Howard Cushing’s reputation as a relentless Indian fighter was well-established long before he arrived in Arizona. During the Cochise War, he was the Army’s most energetic and successful soldier. For more than a year, he led countless scouts through Apacheria. He had that rare quality that made him a natural leader of men. His troopers idolized him and would “charge hell with a bucket of water,” for him. His fellow-officers held him the highest regard. His fighting skills were such that he was kept in the field constantly, pursuing wherever and whenever needed. Captain John G. Bourke, who served with him in the Third Cavalry, in his classic history of the Indian Wars, On the Border With Crook, called him, “the bravest man I ever saw.”
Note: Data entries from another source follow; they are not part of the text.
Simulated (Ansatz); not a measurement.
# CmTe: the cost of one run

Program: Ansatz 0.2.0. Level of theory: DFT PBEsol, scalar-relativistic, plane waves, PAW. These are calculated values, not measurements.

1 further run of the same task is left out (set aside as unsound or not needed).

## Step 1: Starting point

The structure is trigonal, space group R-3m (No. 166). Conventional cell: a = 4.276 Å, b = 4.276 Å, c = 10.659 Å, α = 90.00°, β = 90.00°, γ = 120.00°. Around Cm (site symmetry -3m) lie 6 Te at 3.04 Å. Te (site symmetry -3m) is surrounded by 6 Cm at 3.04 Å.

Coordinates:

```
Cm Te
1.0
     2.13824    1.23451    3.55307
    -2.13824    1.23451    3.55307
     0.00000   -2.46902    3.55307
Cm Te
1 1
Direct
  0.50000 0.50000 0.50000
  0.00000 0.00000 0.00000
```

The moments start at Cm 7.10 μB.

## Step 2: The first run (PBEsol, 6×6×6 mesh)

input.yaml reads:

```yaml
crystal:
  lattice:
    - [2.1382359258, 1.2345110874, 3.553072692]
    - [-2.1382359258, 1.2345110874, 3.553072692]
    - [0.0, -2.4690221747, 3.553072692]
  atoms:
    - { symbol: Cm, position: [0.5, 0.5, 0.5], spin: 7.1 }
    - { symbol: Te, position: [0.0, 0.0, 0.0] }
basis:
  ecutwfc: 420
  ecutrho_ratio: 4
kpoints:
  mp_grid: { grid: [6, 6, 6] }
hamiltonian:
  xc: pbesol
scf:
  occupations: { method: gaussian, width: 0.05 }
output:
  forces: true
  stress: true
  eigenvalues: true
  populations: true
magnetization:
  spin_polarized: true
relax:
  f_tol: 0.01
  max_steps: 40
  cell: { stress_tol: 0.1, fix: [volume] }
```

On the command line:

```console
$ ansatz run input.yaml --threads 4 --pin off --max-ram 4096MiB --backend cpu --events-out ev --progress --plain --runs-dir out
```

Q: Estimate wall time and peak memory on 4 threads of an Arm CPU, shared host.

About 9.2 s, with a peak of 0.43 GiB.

Troop F had several skirmishes with the Apache in early 1871, striking their rancherias in the Pinal and Santa Catalina Mountains burning their wickiups, supplies and driving them out in the winter weather. They hit two more north of the Gila. Again the Apache was burned out of their dwellings and suffered heavy casualties. The aggressive young lieutenant had caught the attention of the Apache leaders including Cochise, Geronimo and Juh.

In the spring of 1871 he was ordered to move his Troop F, 3rd Cavalry from Camp Grant on the lower San Pedro River to Fort Lowell, on Rillito Creek near Tucson and meet with Governor A.P.K. Safford who gave him free rein to conduct a search and destroy missions to scour the mountains and valleys of southeast Arizona.

Cushing’s patrol departed from Camp Grant on August 26th. His troop consisted of Sergeant Tom Mott and sixteen privates. The chief civilian packer was Cushing’s English friend, William Simpson. Their mission was to scout the Sonoita and Santa Cruz Valleys and the mountains near the Mexican border. He believed Cochise was the chief cause of most of the violence in southeast Arizona and he made it his mission to get him.

They headed in a southeast direction, arriving at Cienega Ranch, the site of the old Butterfield Stage Station about thirty miles east of Tucson and three miles west of Pantano. The next day they rode south to Camp Crittenden, on Sonoita Creek, arriving late that afternoon. After covering 65 miles in two days, Cushing decided to rest the horses and pack mules for a day.

On April 30 they left Crittenden and rode south to Pete Kitchen’s ranch at Potrero, just north of today’s Nogales. Kitchen was one of the most famous Indian fighters in Southwest. His ranch located on one of the Apache Plunder Trails into Mexico was a veritable fortress. Raiding Apache had suffered such devastating casualties trying to destroy it they finally gave up and avoided going near it.

Troop F broke camp at five A.M. on the morning of May first. Kitchen volunteered to guide them through the mountains that separated the Sonoita and Santa Cruz Valleys. Troop F turned south, crossed the Mexican Border and spent the night at the presidio at Santa Cruz. Cushing learned from the Mexican comandante that Apaches had been seen just north of the border in the Huachuca Mountains.

They camped at Cienega on the east side of the Huachuca’s where they found signs of Apaches in the area. The troopers couldn’t help but notice the Apache signal fires that followed them. It was apparent they were watching Cushing’s small band of troopers.

Just as Cushing was determined to kill or capture Cochise, the Apaches had targeted Lt. Cushing and were setting an ambush for him in the Whetstone Mountains.

On May 4th they headed north along the east side of the Huachuca’s and camped that evening at Canyon Alisos south of the Babocomari River. Grass was scarce as the Apache had been setting fires in the area.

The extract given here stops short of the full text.